Commercial Lending Success Not Just for Big CUs: Onsite at CUBG

Long-term and short-term commercial lending successes are shared by a $220 million credit union.

St. Helens Community CU President/CEO Brooke Van Vleet discusses the CU’s road to commercial lending success.

SAVANNAH, Ga. – When it comes to commercial lending success and a credit union’s size, bigger doesn’t always mean better. Just ask St. Helens Community Credit Union President/CEO Brooke Van Vleet, who described the ups and downs of the credit union’s 30-year commercial lending journey in a breakout session at the 2018 CUBG National Business Conference last week.
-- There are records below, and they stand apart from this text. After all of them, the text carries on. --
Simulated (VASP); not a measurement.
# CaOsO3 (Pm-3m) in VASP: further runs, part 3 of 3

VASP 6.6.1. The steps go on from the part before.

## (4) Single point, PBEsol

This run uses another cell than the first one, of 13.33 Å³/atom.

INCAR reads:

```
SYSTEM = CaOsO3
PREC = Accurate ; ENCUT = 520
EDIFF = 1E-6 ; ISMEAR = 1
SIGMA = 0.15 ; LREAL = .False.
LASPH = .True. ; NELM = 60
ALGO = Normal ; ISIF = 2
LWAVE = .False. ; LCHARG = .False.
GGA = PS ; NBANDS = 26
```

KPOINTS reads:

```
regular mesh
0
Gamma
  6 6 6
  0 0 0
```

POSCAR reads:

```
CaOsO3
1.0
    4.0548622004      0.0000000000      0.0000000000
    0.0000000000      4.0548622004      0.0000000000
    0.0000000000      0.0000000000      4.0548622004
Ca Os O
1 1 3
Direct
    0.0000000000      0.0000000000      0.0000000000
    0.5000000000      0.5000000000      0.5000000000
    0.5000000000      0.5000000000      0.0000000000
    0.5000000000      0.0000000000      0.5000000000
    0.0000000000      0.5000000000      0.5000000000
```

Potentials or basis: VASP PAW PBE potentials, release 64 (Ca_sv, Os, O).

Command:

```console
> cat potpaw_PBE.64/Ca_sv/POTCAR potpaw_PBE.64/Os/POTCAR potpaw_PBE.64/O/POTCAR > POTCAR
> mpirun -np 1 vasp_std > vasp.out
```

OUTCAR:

The $220 million SHCU, located in the quiet Columbia River-adjacent community of St. Helens, Ore., is grandfathered into the MBL cap due to its long history of commercial lending in the area, and maintains a lending portfolio of approximately one-third commercial, one-third consumer and one-third real estate. From 2013 to 2016, Van Vleet explained, SHCU resolved a few problematic loans, and started placing more emphasis on risk and the credit union’s needs when structuring new loans. The credit union faced some challenges along the way, including a notable loss during the resolution of one particular loan, but it began returning to profitability after 2016, bouncing back from an ROA of 0.52% and net worth of 7.52% in 2016 to an ROA of 1.04%and net worth of 8.79% in 2018 year-to-date.

“While we took the time a few years ago to address some troubled credits that began showing stress a few years after the Recession, the portfolio today is strong and growing, and we believe our commercial lending capability is an important component of successfully serving our community as well as ensuring our future sustainability,” Van Vleet said.

One borrower relationship that Van Vleet said SHCU is especially proud of is with a local logistics support company and has lasted over 20 years; during this time period, the company has seen exponential revenue growth. SHCU meets a unique need by providing equipment financing for the company, which also maintains a sizeable deposit balance with the credit union that fluctuates somewhat seasonally, she noted.

“Many credit unions focus their commercial lending program solely on commercial real estate, and SHCU wants to be able to serve other small business lending needs, such as equipment financing,” she said.

Over the years, SHCU has developed a SEG-like relationship with the logistics support company and provided financial education to its employees – an opportunity Van Vleet noted many credit unions miss in their business borrower relationships. Half of the company’s 30 employees are SHCU members, and the owners allowed the credit union to present its “Going Green Makes Cents” financial wellness program to its entire employee base. “This opportunity has resulted in additional consumer accounts, including mortgage loans, and we’re now in the process of setting up ongoing quarterly seminars for their team,” Van Veet revealed.

Going forward, SHCU plans to focus on identifying strong commercial lending partners, ensuring staff training is ongoing, and building even more community relationships. A rebranding and renaming project is also in the works for SHCU.

“We believe our community involvement is another key success factor in our market that helps create top-of-mind awareness for small business owners,” Van Vleet said, adding that when it comes to commercial lending, SHCU is “in it for the long haul.”